Childcare costs account for a third of a family’s income
In news that will come as no surprise to parents, the latest report is out confirming that childcare is still expensive as hell for the average family. The Center for American Progress – an independent, nonpartisan policy institute – recently issued its yearly childcare cost report, along with fact sheets for all fifty states, and the bottom line is: Childcare is expensive AF.
According to the report, the average cost of center-based child care in the U.S. is nearly 30 percent of the median family income. 30 percent. That means parents are spending nearly 1/3 of their hard-earned dollars on their kids’ care – and that doesn’t even cover things like sports and extracurricular activities, college funds, food, and housing.

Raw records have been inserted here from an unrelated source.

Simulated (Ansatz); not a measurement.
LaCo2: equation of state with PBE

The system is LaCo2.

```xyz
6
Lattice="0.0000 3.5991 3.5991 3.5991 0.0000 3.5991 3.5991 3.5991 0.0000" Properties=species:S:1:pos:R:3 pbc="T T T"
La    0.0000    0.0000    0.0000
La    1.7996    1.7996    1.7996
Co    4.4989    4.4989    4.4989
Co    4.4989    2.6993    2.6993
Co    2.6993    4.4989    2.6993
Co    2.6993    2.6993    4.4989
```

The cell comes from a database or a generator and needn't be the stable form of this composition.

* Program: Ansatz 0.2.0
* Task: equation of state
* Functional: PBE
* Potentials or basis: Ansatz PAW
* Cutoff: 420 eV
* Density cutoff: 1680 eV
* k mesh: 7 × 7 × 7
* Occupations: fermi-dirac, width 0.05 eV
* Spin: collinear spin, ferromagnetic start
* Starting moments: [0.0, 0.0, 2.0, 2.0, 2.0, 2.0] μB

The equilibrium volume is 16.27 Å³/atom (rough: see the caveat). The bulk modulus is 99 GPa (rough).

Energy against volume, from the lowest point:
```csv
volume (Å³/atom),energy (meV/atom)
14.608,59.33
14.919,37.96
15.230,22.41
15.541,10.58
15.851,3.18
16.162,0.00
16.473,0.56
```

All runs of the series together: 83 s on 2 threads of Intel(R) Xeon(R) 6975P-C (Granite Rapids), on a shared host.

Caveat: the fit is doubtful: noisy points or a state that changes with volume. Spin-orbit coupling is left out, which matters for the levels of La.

Childcare is most expensive in D.C., where the average annual cost of care for an infant and a four-year-old is $40,521 – 51% of the medium income for families with children. The most affordable state is Louisiana where childcare for an infant and four-year-old is $10,674, or 20% of the median income for families with children. Overall, families of four in 24 states are paying at least 30 percent of their income on childcare; in only two states (Louisiana and South Dakota) childcare accounts for less than 20 percent of the median family income.
This is bullshit, folks. Childcare has become a Catch-22 for American families. It costs more to send a kid to college than pay for childcare, yet childcare workers aren’t paid a living wage and only 10% of child care programs are considered high quality. In other words, we’re shelling out a boatload of money for modest childcare and the people who are caring for our children are barely able to pay their bills too.
No wonder so many women choose to leave the workforce – except that isn’t necessarily a good option either, as data shows that leaving the workforce for a few years to raise children can cost a family hundreds of thousands of dollars in income, wage growth, and retirement assets. We’re stuck between a rock and hard place, and families with young kids are really feeling the pain.
There has to be a better way. It shouldn’t be this hard to have a job, build a career, and raise a family. We need to find a way to make childcare affordable for families while also paying childcare workers more than poverty wages.
Subsidized childcare, tax credits, paid family leave, and public education are all ways to make the rock and hard place a little less painful. Legislators, we’re looking at you. Not to mention that fact sheets from the Center for American Progress show that if childcare costs didn’t exceed 10% of the median family income there would be a significant boost to a state’s economy.
Flexible work arrangements, like those offered at Patagonia and Latched Mama, would also be a big help. Corporate America, are you listening?
The trouble is working parents are already stretched so thin that finding the time, money, and energy to mobilize and advocate for change is just one more mountain to climb. We need help and we need it now – if not for our sake, then for the sake of our children.